Sunday, February 06, 2005

Carrier influences-why bluetooth gets crippled

We all know bluetooth and we all love it-when it works perfectly. While this wireless transmission system is a standard in almost every Palm powered PDA that doesnt have WLAN, many smartphones have neither of the two. Users always make a fuzz about the omission, but nothing changes in the end-the Qool QDA700 came without bluetooth, and the TREO 650 had its wireless profiles crippled! But why? Bluetooth allows you to attach different peripherals as needed, and allows you to share files with your desktop computer..
Bump, reality check! Many users use bluetooth to access the internet at home. They have a bluetooth dongle/router and surf the internet wirelessly using their home internet access-especialy handy while using a home trainer. Bluetoth peripherals are still uncommon.
Now, its all about internet access. The most expensive service at my carrier is just that-1Meg of GPRS data costs about a €. If I would have done all my surfing via their networks, the company would be rich by now-my T3 creates like 2Meg of traffic a day. Now, a smart phone already has the GPRS access integrated(the T3 would ned bluetoth to connect to a mobile phone), and users want to get their email, etc-thats why they did not get a dumbphone in the first place!
So, now we understand the way providers think-full bluetooth is bad for business. But, why do licencees support this system? Well, every carrier has his own selection of handsets that he subsides and thus sells cheaply. When opening/elongating their contract, most users simply take one of the phones on offer and don't even consider the other alternatives available on the market. Thus, a smartphone without carrier subsidiation is a sitting duck with little mass-market potencial. Carriers know the power that they have over device sales-and have little scruples to use it for maximizing income-even if they have to remove "useless" features from their machines!
What do you think?


Anonymous Anonymous said...

Why do vendors/licensees/whoever go along with what the carriers want? Simple - if you want to be on the carrier's network, you have to follow the carriers rules. I have worked with carriers in previous jobs. They are VERY protective of their networks - after all, it is ultimately their whole business. If they even think something will crash their network they don't let it on. Oh, and unless they test the &*^*&% out of it, they assume everything will crash their network.

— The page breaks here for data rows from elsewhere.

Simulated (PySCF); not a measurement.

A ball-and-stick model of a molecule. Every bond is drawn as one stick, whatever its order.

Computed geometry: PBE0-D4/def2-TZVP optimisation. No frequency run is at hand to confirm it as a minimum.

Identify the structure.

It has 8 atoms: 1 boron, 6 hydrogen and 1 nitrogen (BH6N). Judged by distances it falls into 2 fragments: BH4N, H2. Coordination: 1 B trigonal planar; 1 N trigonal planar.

Now this "reasonable" mentality is used by the beancounters to throttle any mechanism that can rob them of a penny. The only down side is that they're too slow to consider a really good money making opportunity - charge extra for the feature (like Bluetooth DUN - there are a lot of folks who would fork out a few dollars a month for this "additional" feature).

4:26 AM  
Blogger Tam Hanna said...

this is indeed interesting but somehow understandable. Carriers-as you already mentioned-depend on their networks for life. but, I do not see a way how bluetooth/WLAN can damage their networks. How???
The only thing that I see endangered is the revenue margin for GPRS data....
Just my 2 cents and thank you for the comment
Best regards
Tam Hanna

11:29 AM  
Anonymous Anonymous said...

Let us just see what peripherals will come for the Qool ODA 700. Although it already shows a poor battery life without bluetooth there my be things coming in the future..

11:42 AM  
Anonymous Anonymous said...

How could Bluetooth damage a network? Simple - you turn on DUN and now your phone becomes a conduit between the carrier's network and other devices. What are these other devices and what might they push onto your phone and the network? The testers will fight this tooth and nail. The beancounters will want to stem the flow of revenue.

The tester in a carrier network is a very powerful person. They are the gardians of the network and know that nothing gets on unless it gets their approval. Their attitude towards anything new is that it is the most vile source of evilness to their network in existence. It has to prove it is on the side of right.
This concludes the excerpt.